Kiwis claim memorable triumph

Martin Crowe keeps the score ticking over and finds a gap in the field
Crowe finds a gap in the field
The 1992 tournament saw this Antipodean clash when the underdogs came out on top.

The 1992 World Cup was given the perfect start by the schedulers with a grandstand match between the two hosts in the opening game.

New Zealand welcomed Australia to Auckland and to the delight of the home crowd gained revenge for the two defeats that they had suffered at the hands of their Antipodean rivals in 1987.

Those two group matches had been the first time the teams had met in cricket's premier one-day competition.

Australia enjoyed narrow wins in both matches en route to lifting the trophy.

But in Auckland, like the two previous defending champions who also lost their opening matches, they came unstuck against Martin Crowe's inspired captaincy.

The New Zealander won the toss and elected to bat - a decision he may have wistfully rued when John Wright was out to the first legal ball of the match following two Craig McDermott wides.

A second wicket fell with the score at 13 and Crowe found himself at the crease earlier than he would have imagined.

MATCH FACTS
22 February 1992
New Zealand won by 37 runs
N Zealand: 248 for six (50 ovs)
Martin Crowe 100*
Ken Rutherford 57
Craig McDermott 2 for 43
Australia: 211 all out (48.1 ovs)
David Boon 100
Steve Waugh 38
Gavin Larsen 3 for 30
But where others had failed, he flowed and led from the front.

Despite carrying a knee injury, Crowe put on 118 in 25 overs with Ken Rutherford and reached three figures off the penultimate ball of the innings in a three-hour knock.

He cajoled the best out of the lower order, Chris Harris, Ian Smith and Chris Cairns all making small cameos at a run-a-ball or better.

And then, on a slow pitch, Crowe pulled the first of his tactical masterstrokes when Australia set about their target of 249.

In the second over he threw the ball to off-spinner Dipak Patel, and the contrasting fortunes of his two opening bowlers, Cairns and Patel confirmed the success of the audacious ploy.

While Cairns was carted for 30 runs from his first four overs, Patel bowled a tight, disciplined seven-over spell for 17.
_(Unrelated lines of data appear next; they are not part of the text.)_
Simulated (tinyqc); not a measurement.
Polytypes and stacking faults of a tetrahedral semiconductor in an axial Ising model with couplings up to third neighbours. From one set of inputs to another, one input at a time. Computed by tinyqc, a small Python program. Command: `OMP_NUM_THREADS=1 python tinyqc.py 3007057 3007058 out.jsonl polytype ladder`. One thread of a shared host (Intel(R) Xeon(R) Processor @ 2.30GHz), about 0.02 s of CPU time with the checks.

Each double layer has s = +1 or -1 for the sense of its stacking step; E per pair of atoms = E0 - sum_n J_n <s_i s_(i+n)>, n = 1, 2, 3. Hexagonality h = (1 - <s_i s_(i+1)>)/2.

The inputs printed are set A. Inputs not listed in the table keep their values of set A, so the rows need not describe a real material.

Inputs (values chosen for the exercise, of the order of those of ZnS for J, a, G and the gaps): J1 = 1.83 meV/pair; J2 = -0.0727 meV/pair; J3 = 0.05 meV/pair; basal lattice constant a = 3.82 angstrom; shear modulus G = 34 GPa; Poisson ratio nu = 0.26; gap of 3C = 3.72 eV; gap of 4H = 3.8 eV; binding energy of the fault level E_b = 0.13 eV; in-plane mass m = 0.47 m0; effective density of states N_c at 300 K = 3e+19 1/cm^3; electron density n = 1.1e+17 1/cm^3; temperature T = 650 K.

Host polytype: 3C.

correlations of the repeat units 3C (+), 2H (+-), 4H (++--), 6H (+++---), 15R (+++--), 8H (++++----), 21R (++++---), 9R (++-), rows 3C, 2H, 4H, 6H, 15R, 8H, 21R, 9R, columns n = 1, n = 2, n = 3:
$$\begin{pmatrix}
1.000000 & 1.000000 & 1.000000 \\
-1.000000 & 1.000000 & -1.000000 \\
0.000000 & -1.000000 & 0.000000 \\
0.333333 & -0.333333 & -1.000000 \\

In addition Crowe rotated his bowlers, who all, bar Cairns, took a wicket, so that the opposing batsmen were unable to settle.

David Boon matched Crowe in scoring exactly 100, and like the Kiwi he scored 11 fours.

But unlike his fellow centurion he was dismissed, run out moments after Steve Waugh, Australia's second highest scorer, was out.

From 199 with Waugh and Boon at the crease with 50 still needed from five overs, Australia capitulated.

The last five wickets fell in the space of 17 balls, and Crowe and his team were feted by a sell-out Eden Park crowd.

It was the start of a magnificent run of seven unbeaten matches that carried New Zealand through to the semi-finals in top spot.

Crowe continued to open the bowling with Patel, frequently changed his bowlers and later in the tournament augmented the batting with the addition of Mark Greatbatch as a bludgeoning clubber at the top of the order.

And but for a mercurial effort by Inzamam-ul-Haq in the semi-final when Pakistan were all but beaten, New Zealand would have made the final.

In contrast the highly-fancied Australians never recovered from the early setback, losing three of their first four matches - their sole win, by one run, coming in a rain-affected outing against India.